High-grade debt issuance by the oil and gas sector was on track to set a new record of approximately $106 billion in 2012, surpassing the prior high of $104 billion set in 2009. Similarly attractive conditions may lie ahead for prospective oil and gas issuers in 2013.

“Energy is viewed as the asset class of choice in fixed income,” says Greg Hall, head of natural resources debt capital markets at Barclays.

He attributes record issuance to both industry-specific and technical factors.

With attractive expected drilling economics, integrated oil and E&P issuers are “locking in near record-low long-term rates” as they set capital budgets focused on continued oil and liquids-rich production growth.

In addition, “there is huge technical demand, as investors continue to pour money into the sector,” says Hall. “Investors are drawn to the relative safety of the asset class and the fact that these are familiar companies with assets in the ground. And there is still an opportunity to pick up yield, even at these coupons.”

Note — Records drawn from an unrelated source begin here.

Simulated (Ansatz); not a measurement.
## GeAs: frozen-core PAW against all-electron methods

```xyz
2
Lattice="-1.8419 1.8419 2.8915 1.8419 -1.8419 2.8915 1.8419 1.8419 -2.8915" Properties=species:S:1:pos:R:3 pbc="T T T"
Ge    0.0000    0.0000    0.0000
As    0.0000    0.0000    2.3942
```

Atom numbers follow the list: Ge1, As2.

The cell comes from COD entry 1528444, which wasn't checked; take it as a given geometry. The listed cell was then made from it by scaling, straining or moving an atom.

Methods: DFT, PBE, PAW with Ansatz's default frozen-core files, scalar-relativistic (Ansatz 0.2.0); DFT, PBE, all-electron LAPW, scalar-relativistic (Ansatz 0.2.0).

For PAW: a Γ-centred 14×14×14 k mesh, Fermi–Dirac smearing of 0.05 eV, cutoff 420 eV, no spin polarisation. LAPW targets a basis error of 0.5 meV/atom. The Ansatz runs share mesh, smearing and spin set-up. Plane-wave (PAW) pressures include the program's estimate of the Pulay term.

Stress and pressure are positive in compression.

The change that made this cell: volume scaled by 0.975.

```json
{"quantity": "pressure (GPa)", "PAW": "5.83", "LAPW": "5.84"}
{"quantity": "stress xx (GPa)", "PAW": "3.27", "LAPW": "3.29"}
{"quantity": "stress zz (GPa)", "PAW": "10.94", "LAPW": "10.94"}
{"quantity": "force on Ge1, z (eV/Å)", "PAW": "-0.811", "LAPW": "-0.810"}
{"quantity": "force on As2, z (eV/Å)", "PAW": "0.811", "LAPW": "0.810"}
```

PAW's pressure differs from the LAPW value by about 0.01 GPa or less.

With Federal Reserve policy “keeping treasury rates artificially low, coupled with technical demand driving spreads tighter, we have a confluence of events here that is awfully attractive for issuers, and they are taking advantage of it in record numbers.”

Energy issuer coupons are in the lowest 1% of energy debt issued over the past 10 years, with five of the six lowest coupons issued in November-December of 2012, according to Barclays.

Energy issuance has been active across subsectors. For example, in the E&P sector, ConocoPhillips in December issued two debt tranches ($1 billion apiece, one five-year and one 10-year) at coupons of 1.05% and 2.40%, while offshore drilling contractor Rowan Companies issued two tranches ($200 million of 10-year, $400 million of 30-year) at 4.875% and 5.40%.

Midstream has also been well represented as infrastructure buildout expands to serve growing shale plays. Plains All American issued two tranches ($400 millon of 10-year, $350 million of 30-year) at 2.85% and 4.30%.

What’s the outlook for 2013?

“We expect 2013 to be active again,” says Hall. “Capex budgets continue to increase, and non-U.S. issuers view the U.S. dollar market favorably from a cost perspective. The wild card will likely remain acquisition financing volume.”